A portrait of the artist Hank Jones, taken over two decades, emerges from these three recording sessions, and it’s most flattering. The pianist’s “sittings” consist of a 1956 studio date plus two nights at the Village Vanguard. Ironically, there’s an unevenness in sound quality on the studio-recorded The New York Rhythm Section, but there is never a hint of unevenness when it comes to Jones’ playing. He is a paragon of consistency: always elegant, refined and one helluva swinger. The 21 tracks cover everything from straightahead swing to polite bop. Jones’ standout moments come on “Polka Dots and Moonbeams,” with his trademark gentle touch, and “Do Nothin’ Till You Hear From Me,” where Jones shows off his penchant for reharmonizing and his agility with block chords. Bassist Milt Hinton provides another highlight on his own lovely ballad, “Mona’s Feeling Lonely,” accompanied only by Barry Galbraith’s guitar. Another original worth mentioning is the deliciously slow blues by guest trombonist Jimmy Cleveland-not only for his exceptional playing but also for Jones’ memorable comping.

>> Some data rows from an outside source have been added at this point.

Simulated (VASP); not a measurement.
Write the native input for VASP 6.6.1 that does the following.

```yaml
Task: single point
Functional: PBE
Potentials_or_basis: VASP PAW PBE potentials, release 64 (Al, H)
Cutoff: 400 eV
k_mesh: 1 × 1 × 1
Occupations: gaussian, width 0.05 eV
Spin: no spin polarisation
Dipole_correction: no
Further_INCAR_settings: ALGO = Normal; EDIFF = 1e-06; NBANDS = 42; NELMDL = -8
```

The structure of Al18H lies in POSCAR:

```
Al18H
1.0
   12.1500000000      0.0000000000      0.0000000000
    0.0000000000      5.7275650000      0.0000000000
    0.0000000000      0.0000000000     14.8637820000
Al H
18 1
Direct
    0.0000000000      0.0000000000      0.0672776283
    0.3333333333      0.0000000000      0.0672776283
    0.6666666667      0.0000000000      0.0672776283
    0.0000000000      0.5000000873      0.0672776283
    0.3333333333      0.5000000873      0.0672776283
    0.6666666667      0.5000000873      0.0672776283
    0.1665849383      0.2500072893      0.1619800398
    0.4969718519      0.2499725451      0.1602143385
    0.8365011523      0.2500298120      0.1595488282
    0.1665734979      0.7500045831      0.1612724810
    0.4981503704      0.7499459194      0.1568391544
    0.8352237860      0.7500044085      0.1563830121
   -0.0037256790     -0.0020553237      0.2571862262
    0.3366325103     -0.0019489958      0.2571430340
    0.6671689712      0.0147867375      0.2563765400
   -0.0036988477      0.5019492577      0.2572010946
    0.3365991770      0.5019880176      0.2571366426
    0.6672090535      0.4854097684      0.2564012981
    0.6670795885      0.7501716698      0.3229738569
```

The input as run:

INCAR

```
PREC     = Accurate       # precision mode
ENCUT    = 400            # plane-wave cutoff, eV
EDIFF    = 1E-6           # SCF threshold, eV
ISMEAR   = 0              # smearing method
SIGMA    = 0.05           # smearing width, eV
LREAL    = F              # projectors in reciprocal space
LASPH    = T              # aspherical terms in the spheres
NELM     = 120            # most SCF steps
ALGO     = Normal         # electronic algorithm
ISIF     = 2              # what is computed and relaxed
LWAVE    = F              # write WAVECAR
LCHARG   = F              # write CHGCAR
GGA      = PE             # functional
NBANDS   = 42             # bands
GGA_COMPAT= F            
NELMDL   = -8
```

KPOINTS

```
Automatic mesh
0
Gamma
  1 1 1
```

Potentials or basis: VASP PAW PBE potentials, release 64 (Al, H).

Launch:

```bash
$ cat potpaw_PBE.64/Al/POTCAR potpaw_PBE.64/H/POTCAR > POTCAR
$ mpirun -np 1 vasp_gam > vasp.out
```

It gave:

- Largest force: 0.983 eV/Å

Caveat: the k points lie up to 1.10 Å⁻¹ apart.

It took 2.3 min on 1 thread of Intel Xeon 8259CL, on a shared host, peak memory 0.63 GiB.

Fast-forward to 1977 and two unforgettable nights of high-energy jazz from Jones, bassist Ron Carter and drummer Tony Williams. So equally are the contributions made, solo-wise and in ensemble playing, that this group could only be called the Great Jazz Trio. As for Jones himself, there is not one iota of difference in his technique, harmonic chops or overall taste in the 20-plus years that had passed since the N.Y. Rhythm Section recording. He not only passes the test of time, he seems to stop it, showing even more maturity, but not forsaking his sense of humor. During his solo on Williams’ original “Lawra,” with rhythmic bombs bursting in air, Jones’ drops in that corny old exercise “Nola,” and, shortly thereafter, interpolates “I’m Beginning to See the Light.” Carter does some of the same by slyly inserting “Bushel and a Peck” into a solo during his own “12+12.” The trio’s sound might have you thinking each member is going his own way, but listen more carefully. Carter and Williams truly converse in “Nardis,” and this was a well-integrated, great jazz trio.